T4c-patrol - Patrolling in polygonal environment

The task is to implement the computation of turning probability in perimeter patrolling.

Deadline	January 7, 23:59 PST
Points	3
Label in BRUTE	t4c-patrol
Evaluation	upload strategy computation in `strategy.py` to brute
Resources	none

Assignment

Implement following algorithm to compute turning probability $p$.

Create a matrix of size [2d + 1, 2d + 1], initialized with 0s
// Fill out all entries in M as follows:
M[2d, 2d] = 1
for i = 0, i < 2d, i++ do
    direction = (i mod 2==0 ? 1 : -1)
    M[i,(2*direction+i) mod (2d+1)] = p
    M[i,(direction+i) mod (2d+1)] = 1-p
end
// M to the power of t to calculate state probabilities after t steps
// in a sense of a matrix multiplication not only elementwise
MT = M^t  
Res = vector of size d initialized with 0s
// Collect resulting probabilities
for loc = 0, loc < d, loc++ do
    Res[loc] = MT[2loc][2d]
end
return Res

To solve the problem, implement the following two functions, generate_function and optimal_strategy and upload them to BRUTE in file strategy.py. The generate_function function is prescribed as follows:

def generate_function(d, t, p):
    """
    Function to generate the probability of stopping an attack for each segment given some p
 
    Parameters
    ----------
    d:int
        number of spaces between two closest agents
    t:int
        the time required by the attacker to breach the fence
    p:float
        probability of continuing forward
 
    Returns
    -------
    f:float[d]
        list of probabilities of stopping an attack for each segment

example behavior: input: $(3,2,0.5)$, returns: $[0.25,0.25,0.5]$.

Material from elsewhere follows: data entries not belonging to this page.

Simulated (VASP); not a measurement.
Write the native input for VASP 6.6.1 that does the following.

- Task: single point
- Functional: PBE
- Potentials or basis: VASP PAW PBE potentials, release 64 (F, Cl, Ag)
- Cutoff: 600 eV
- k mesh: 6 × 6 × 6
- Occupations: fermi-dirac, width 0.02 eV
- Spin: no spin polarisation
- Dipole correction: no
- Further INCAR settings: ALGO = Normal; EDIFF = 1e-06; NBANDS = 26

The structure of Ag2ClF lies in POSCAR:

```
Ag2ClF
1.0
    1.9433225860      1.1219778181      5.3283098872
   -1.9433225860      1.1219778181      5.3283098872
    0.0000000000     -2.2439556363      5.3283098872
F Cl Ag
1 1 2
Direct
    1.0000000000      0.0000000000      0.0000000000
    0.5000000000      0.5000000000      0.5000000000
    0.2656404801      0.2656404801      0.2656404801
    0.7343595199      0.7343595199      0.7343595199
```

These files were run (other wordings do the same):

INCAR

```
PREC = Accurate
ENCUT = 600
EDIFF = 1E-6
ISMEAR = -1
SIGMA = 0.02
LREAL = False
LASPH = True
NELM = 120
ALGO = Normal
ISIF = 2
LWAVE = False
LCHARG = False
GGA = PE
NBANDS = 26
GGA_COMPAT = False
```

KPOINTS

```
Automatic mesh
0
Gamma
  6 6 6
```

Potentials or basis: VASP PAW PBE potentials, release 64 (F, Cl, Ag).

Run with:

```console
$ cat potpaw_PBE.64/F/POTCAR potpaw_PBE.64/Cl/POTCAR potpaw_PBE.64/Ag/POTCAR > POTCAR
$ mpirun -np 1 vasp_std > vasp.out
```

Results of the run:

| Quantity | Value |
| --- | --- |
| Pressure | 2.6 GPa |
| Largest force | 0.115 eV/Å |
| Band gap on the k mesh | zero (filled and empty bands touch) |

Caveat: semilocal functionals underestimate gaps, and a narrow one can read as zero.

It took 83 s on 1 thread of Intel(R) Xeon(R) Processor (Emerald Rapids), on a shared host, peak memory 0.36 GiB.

example behavior: input: $(4,2,0.25)$, returns: $[0.1875, 0.0, 0.0625, 0.25]$.

The optimal_strategy function has the following prescription

def optimal_strategy(d, t, splits):
    """
    Function to generate the probability of stopping an attack for each segment given some p
 
    Parameters
    ----------
    d:int
        number of spaces between two closest agents
    t:int
        the time required by the attacker to breach the fence
    splits:int
        a number of values of p from 0 to 1 to be created, e.g. for splits = 3, we will have p in [0,0.5,1]
 
    Returns
    -------
    f_all:float[d][splits]
        list of lists, one for each segment, and in the list for the segment are probabilities of stopping an attack for all possible p
    f_min:float[splits]
        list of minimal probabilities of stopping an attack for each p
    strategy:float
        value of the optimal p
    prob:float
        the worst-case probability of stopping an attack given strategy

example behaviors: input: $(3,2,3)$, returns: $([[0.0, 0.25, 0.0], [0.0, 0.25, 1.0], [0.0, 0.5, 1.0]], [0.0, 0.25, 0.0], 0.5, 0.25)$

input: $(3,2,5)$, returns: $([[0.0, 0.1875, 0.25, 0.1875, 0.0], [0.0, 0.0625, 0.25, 0.5625, 1.0], [0.0, 0.25, 0.5, 0.75, 1.0]], [0.0, 0.0625, 0.25, 0.1875, 0.0], 0.5, 0.25)$

Evaluation

The strategy computing functions should be submitted to Brute and if there is some mistake it will show you the input and wrong output on public testing scenarios.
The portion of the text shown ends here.